In 2012, journalist Dan Lyons, who’d previously been employed as the technology editor at Newsweek magazine, was in his 50s and desperately looking for work. He’d just been fired and was now facing a radically different job market.
He wasn’t alone. The internet-technology boom of the 2000s was causing many older professionals to reevaluate their positions in the media industry.
During the early 2000s, new internet-based tech companies, including Google, Facebook, Zynga and Groupon, were on the rise. Meanwhile, traditional media industries, such as newspapers and magazines, were struggling to survive and adapt.
These newly ascendant companies were offering products and services that were changing central human activities – how we shop and socialize, how we get our news and information.
Instead of relying on newspapers and magazines, readers could now get all the information they needed with a simple click. Print magazines like Newsweek were in free-fall as advertisers began moving to online platforms and people began canceling their subscriptions.
All of this led to Lyons being let go, just after Newsweek – the very company he was working for – published an article entitled “The Beached White Male.” Ironically, it was about a generation of experienced, older professionals who were suddenly finding themselves bereft of work due to company cutbacks.
To find a new job, Lyons needed to reinvent himself – and his attempt at transformation led him to the new world of start-ups.
Lyons was married, had two young kids and was the sole breadwinner, all of which made a steady job and good health insurance imperative.
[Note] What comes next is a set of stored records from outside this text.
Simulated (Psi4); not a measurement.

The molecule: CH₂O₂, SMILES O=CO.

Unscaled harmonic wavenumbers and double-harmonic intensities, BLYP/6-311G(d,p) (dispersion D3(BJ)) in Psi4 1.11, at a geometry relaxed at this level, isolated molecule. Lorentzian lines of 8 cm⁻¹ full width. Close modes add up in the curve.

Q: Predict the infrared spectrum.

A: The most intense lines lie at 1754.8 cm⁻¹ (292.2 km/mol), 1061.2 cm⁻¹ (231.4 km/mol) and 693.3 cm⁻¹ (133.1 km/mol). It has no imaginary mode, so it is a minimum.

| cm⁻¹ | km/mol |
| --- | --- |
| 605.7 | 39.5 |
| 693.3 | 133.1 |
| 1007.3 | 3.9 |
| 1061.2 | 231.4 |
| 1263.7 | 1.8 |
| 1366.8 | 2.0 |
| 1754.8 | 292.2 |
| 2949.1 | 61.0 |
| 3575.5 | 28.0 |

His first new job took him to San Francisco, where he worked for a tech-news website called ReadWrite.
It was okay, but not ideal, since his family was rooted on the other side of the country, in Boston. However, while in San Francisco, he also got a first-hand look at the booming start-up businesses of Silicon Valley.
This got him thinking: Maybe he could reinvent himself as a writer in the marketing department of a start-up?